Come to Greenland and slow down!

Greenland is a place that encourages you to take time and stop to say hello in the street, and this mentality fits well with the quiet pace of hiking, fishing, picking berries, and dog sledding which all make Greenland a suitable place for promoting slow tourism.

The essence of slowing down is a reason to come to Greenland, agreed the delegates who participated in a business development conference organised by Qaasuitsup Kommunia in Ilulissat this January.

This thought reflects trends of today: slowness is increasingly being promoted as an attractive reason to visit a destination. So how can the Greenland tourism industry tap into this growing phenomenon?

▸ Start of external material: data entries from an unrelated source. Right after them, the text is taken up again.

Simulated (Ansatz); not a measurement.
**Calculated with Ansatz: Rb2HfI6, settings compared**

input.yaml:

“In my job I have a fair amount of stress and activity, so holiday is a chance for me to unwind, to calm down, and breathe. I like to step away from the chaos, and slip into nature. I don’t like to disturb my surroundings, and I don’t like to be disturbed.”
- Wilderness Seeker

“You can get a feel for a culture in a short time, but if you want to really understand and learn the culture, you will have to stay there for a long time.”
- Globetrotter’

Values of slow adventure

The concept of slow adventure has been explored by many countries such as Scotland, Norway, and Finland, especially in places where there is a strong link between destinations and wilderness. This recent development is connected to such global trends as the slow life, sustainability and well-being, according to Dr José-Carlos García-Rosell, a lecturer at the Multidimensional Tourism Institute in Finland.

Slow adventure focuses on the journey more than the destination or microactivity. It mirrors the essence of the Scandinavian outdoor way of living. In Norwegian it is known as ‘friluftsliv’, a concept which holds time, dwelling, being in the outdoors along with the impact of place on self and body as important.

In Finnish Lapland, they are now witnessing how small villages are becoming interesting destinations by offering visitors a taste of their day-to-day life. A good example is the village of Salla with its slogan 'in the middle of nowhere' and products such as a 'nothing is happening week', proposes Garcia Rosell. Note this does not mean that there is nothing happening. Rather, in Salla one will not be distracted by noise but instead ‘only the sound of a bear snoring in its nest or the Northern Lights flaming in the sky’. Silence, the periphery, polar nights and everyday life are becoming essential ingredients for the development of attractive destinations.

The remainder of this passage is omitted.